If you've programmed for any length of time, you should be able recognize both of these paradigms, and have almost certainly worked with both of them here and there during your projects (consciously or not).

Well, if you haven't given the ramifications of each "pyramid scheme" a whole lot of thought until now, it's time to start. Both choices may seem equally viable on the outside, so all things being equal you should be able to choose either method at will. Once you get down to implementation though (especially in C++), all things are not equal. I wasn't kidding when I said earlier that such choices can make or break a project, and I've seen it happen more times than I can recall. And you know what? It's still happening, and projects are still spinning out of control because of it, often without the programmers ever realizing what happened. If you were never conscious of this decision before, now's the time to remedy the situation.

Top-down design is good for applications that follow a common framework, such as word processors, spreadsheets, and many other end-user applications with a fixed scope. It's also good within certain game programming subsystems like window managers, or entity class trees. But personally, I am very strongly convinced that top-down design is completely and totally inappropriate for game engine architecture or anything similarly large enough in size and diverse enough in scope of implementation. Game engine internals have too many different things going on that have nothing to do with each other, and if you try to connect them via a common top-down thread you'll likely be asking for trouble. At the very least, reuse is crippled (since your low-level subsystems become tied to the project they're in) and distribution of labor becomes troublesome (since the subsystems are so intertwined). And at the worst, your project can grind to a halt because a critical design error made somewhere at the top can devastate every single subsystem in the project. Regardless, game engines designed from the top down will suffer delays, guaranteed. I say this with conviction and I've yet to be proven wrong on it.

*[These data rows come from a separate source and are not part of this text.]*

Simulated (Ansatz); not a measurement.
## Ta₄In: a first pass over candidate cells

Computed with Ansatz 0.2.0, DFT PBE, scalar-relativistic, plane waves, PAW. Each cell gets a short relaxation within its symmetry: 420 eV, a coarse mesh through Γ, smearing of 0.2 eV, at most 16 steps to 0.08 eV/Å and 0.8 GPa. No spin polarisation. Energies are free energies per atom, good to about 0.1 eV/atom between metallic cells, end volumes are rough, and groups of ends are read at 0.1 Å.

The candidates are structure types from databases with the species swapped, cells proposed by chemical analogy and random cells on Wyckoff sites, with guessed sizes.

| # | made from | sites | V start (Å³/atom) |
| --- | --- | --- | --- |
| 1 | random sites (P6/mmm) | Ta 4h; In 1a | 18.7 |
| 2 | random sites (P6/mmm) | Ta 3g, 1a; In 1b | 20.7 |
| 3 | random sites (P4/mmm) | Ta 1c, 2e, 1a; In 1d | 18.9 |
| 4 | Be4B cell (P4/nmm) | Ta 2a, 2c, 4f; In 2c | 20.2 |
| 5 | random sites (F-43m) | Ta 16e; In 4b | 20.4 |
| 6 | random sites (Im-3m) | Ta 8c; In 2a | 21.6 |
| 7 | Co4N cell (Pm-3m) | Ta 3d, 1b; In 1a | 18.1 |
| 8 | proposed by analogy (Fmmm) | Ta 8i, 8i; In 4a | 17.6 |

So what's the big deal? Why do I stress bottom-up so much over top-down when writing game engine code? It breaks down into two different areas, "logical" issues and "physical" issues. Logical issues are concerns that relate to conceptual design unrelated to its implementation, and physical issues relate to implementing a design in a given language. While I can't talk about all the concerns here, we'll talk about two of the big ones: the logical issue of inheritance vs. composition and how it affects code reuse and encapsulation, and the physical issue of C++ class exposure.

Inheritance vs. Composition

Object-oriented programming pundits have a major problem on their hands, and I don't know how many of them realize it. The problem is an inherent conflict of interest between how OOP is usually taught, and how it often needs to be used in the real world.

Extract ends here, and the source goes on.